A Tribute to Hugh Cholmondeley
To say that Hugh Neville John Cholmondeley was a golden voice of broadcasting in Guyana in the 1960’s and early 1970’s is to speak a truth but not to tell the whole story. While he had a voice that commanded attention, it was his recognition that broadcasting had a key role to play in enlightening society that distinguished him.
In 1968, he became the first general manager of the Guyana Broadcasting Service (GBS). In that role, he set about two important and standard setting tasks. The first was to establish a team of outstanding broadcasters in Guyana who would extend the boundaries of radio beyond a purveyor of entertainment into the realm of debate on national issues; of investigative broadcast journalism; of reflecting the society through documentaries; and “live” coverage of national events when and as they happened. His early radio documentary series ” was path breaking.
“Action Line” – a live, call-in programme, open to the public was an early feature of GBS which began broadcasting on October 1, 1968 to the theme song “Puppet on a String”. It was Hugh’s philosophy that GBS would be the “puppet” and the public would pull its strings. “Action Line” became the bane of many politicians’ lives, but it also served as a vehicle for change. People raised real issues that affected their daily lives in a public discourse that authorities could not ignore.
Grappling with the political issues of the post-independence period was a difficult task. GBS was government-owned, but recognising that it should not be government-controlled, Hugh established its financial independence by programming that made it profitable through advertising. He also tried to establish balance in the station’s political coverage. He initiated interrogative programmes such as “live” interviews, which he and I conducted, with the then Prime Minister Forbes Burnham and the then Opposition Leader Cheddie Jagan.

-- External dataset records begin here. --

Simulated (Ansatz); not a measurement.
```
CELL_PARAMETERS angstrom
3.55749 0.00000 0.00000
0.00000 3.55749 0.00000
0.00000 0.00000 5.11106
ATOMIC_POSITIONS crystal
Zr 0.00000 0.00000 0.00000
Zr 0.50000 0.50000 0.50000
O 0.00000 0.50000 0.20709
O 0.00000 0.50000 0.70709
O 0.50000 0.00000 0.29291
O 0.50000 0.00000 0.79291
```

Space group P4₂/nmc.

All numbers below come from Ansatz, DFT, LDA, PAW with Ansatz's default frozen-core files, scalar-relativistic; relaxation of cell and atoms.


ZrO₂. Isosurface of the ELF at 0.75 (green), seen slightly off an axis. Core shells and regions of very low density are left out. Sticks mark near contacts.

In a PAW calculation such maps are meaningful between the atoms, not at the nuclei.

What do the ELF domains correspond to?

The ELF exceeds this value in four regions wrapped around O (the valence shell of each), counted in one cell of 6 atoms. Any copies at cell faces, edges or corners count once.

Beyond his own talent as a broadcaster, it was as a broadcast administrator that Hugh displayed consummate skill. To carry out the vision he had for GBS, he recruited what could now be regarded as a star-studded cast of broadcasters including Vic Insanally, Clairmont Taitt, Beverley-Ann Rodrigues, Matthew Allen, Wordsworth McAndrew, Terry Holder, Keith Barnwell, Christopher Deane, Carlton James, Ken Corsbie and (at the risk of being immodest) Ron Sanders. In the newsroom, Cecil Griffith led a team of experienced news and sports reporters, among whom were Reds Pereira and Bruiser Thomas.
It should be recalled that throughout this period, Guyana did not have television. Across the country, people relied on radio for information and entertainment. Further, GBS had no monopoly. It competed with Radio Demerara, headed by Rafiq Khan (one of Hugh’s mentors). To succeed and fulfil its role, GBS required a respected leader – and that Hugh undoubtedly was. We followed him willingly and joyfully.
He left GBS in early 1973 when I succeeded him as General Manager and programme Director. He moved on to concentrate on important work in regional broadcasting that he had begun in 1968. He had worked diligently to help establish the Caribbean Broadcasting Union (CBU) to bring the region closer together through joint and shared programming by radio and television stations. Among another of his path-breaking initiatives was “Horizons”, a Sunday at Noon live broadcast simultaneously by radio stations in Guyana, Barbados and Trinidad and Tobago.
He had also been working on establishing the Caribbean News Agency (CANA) to replace Reuters as the mechanism for news exchange between Caribbean countries. For decades, Caribbean countries received news about each other from the headquarters of news agencies in London, New York and Paris. CANA made the links direct, and Hugh played a vital role in its conception and implementation. He has left the region the legacy of those two still surviving institutions whose potential for enhancing regional integration remains great.
He became the Caribbean representative for UNESCO and in that position, he presented projects for funding that aided communication throughout the region. His paths and mine crossed again at that time while I served on the Executive Board of UNESCO and on the Board of the International Programme for the Development of Communication. Hugh was an indefatigable champion of Caribbean communication causes at every meeting.
Eventually, he moved on to do work for the UN in Somalia at a time of grave conflict. Always fretful about Guyana, he also played a role in assisting the three CARICOM negotiators (Sonny Ramphal, Alister McIntyre and Henry Forde) when the “Herdmanston Accord” was fashioned in 1997-1998 to secure a peaceful resolution of a political conflict that followed the 1997 general elections. To his death, he remained a Guyanese patriot deeply concerned about the need and importance for official machinery that would ameliorate party political discord and set the country on the path of public peace, racial tolerance and equity of treatment of all Guyanese.
Guyana and the Caribbean has lost an outstanding son who will long be remembered by those whose lives he touched indelibly.